Converting text from an encoding to another

In order to convert text from a text encoding to another, you must use the cahute_convert_text() function. There are several possible approaches you can take.

Using single pass conversion for small buffers

For small blobs of data, such as the name of a program, or the name of a file or directory, you can use a one pass approach with a static buffer.

In this case, you can make a single call to cahute_convert_text(), which in nominal cases, should return either:

  • CAHUTE_OK, if the input data has been read in its entirety, and no sentinels were detected.

  • CAHUTE_ERROR_TERMINATED, if a sentinel has been encountered in the source data.

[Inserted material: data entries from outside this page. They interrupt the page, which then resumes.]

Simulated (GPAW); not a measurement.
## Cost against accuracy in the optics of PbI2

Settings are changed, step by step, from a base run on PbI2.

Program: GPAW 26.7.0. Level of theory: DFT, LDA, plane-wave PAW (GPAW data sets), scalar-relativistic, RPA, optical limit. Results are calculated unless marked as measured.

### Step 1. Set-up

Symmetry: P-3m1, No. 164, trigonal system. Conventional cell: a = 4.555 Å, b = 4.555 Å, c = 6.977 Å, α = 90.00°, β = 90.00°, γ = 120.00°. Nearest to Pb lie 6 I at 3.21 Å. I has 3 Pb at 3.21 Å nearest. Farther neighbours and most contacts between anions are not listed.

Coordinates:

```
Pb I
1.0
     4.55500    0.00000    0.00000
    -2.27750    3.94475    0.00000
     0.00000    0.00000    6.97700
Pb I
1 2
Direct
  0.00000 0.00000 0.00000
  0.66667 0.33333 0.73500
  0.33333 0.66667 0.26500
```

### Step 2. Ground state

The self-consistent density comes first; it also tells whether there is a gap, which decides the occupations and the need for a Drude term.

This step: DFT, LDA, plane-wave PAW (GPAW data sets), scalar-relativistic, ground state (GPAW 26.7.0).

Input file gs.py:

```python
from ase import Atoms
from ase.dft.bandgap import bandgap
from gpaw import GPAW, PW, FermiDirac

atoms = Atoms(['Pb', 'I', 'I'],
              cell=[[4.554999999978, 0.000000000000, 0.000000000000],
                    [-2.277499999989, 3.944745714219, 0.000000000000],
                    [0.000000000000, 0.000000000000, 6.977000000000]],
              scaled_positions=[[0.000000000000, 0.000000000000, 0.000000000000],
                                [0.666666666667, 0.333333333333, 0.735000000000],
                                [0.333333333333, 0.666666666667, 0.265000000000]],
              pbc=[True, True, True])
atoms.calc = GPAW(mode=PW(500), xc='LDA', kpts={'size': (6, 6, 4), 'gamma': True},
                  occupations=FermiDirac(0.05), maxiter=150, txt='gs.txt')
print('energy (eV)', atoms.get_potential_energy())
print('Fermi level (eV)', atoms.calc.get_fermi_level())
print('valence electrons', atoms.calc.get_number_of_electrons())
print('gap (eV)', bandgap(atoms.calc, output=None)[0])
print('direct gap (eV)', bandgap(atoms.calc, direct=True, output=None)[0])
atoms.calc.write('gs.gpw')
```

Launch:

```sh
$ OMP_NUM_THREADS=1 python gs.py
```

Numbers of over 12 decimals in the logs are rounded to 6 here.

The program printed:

An example implementation is the following:

/* Compile using: gcc convert-simple.c `pkg-config cahute --cflags --libs`. */

#include <cahute.h>

/* Example buffer to convert. */
static cahute_u16 example[] = {
    '\\',
    '\\',
    'f',
    'l',
    's',
    '0',
    '\\',
    'a',
    'n',
    'g',
    0xCE,
    '.',
    't',
    'x',
    't'
};

int main(void) {
    char buf[128];
    cahute_u8 *dest = buf;
    size_t dest_size = sizeof(buf);
    void const *source = example;
    size_t source_size = sizeof(example);
    int err;

    err = cahute_convert_text(
        (void **)&dest,
        &dest_size,
        &source,
        &source_size,
        CAHUTE_TEXT_ENCODING_UTF8,
        CAHUTE_TEXT_ENCODING_9860_16_HOST
    );
    if ((!err || err == CAHUTE_ERROR_TERMINATED) && !dest_size) {
        /* We need enough space to add a terminating zero here. */
        err = CAHUTE_ERROR_SIZE;
    }

    if (err) {
        printf("Conversion has failed: error 0x%04X has occurred.\n", err);
        return 1;
    }

    *dest = 0;

    printf("Result: %s\n", buf);
    return 0;
}

This program displays the following output:

Result: \\fls0\angθ.txt

Using multi pass conversion on output

If your source data is larger, you can do multiple passes into a buffer before either placing the result into a stream, or reallocating a buffer progressively using realloc().

For every pass, you need to call cahute_convert_text() with the output set to your buffer, and the input set to your source memory. On every pass, in nominal circumstances, the function will return one of the following:

  • CAHUTE_OK, if the conversion has terminated successfully, i.e. if there was no more contents to read from the input.

  • CAHUTE_ERROR_TERMINATED, if the conversion has been interrupted due to a sentinel being found in the source data.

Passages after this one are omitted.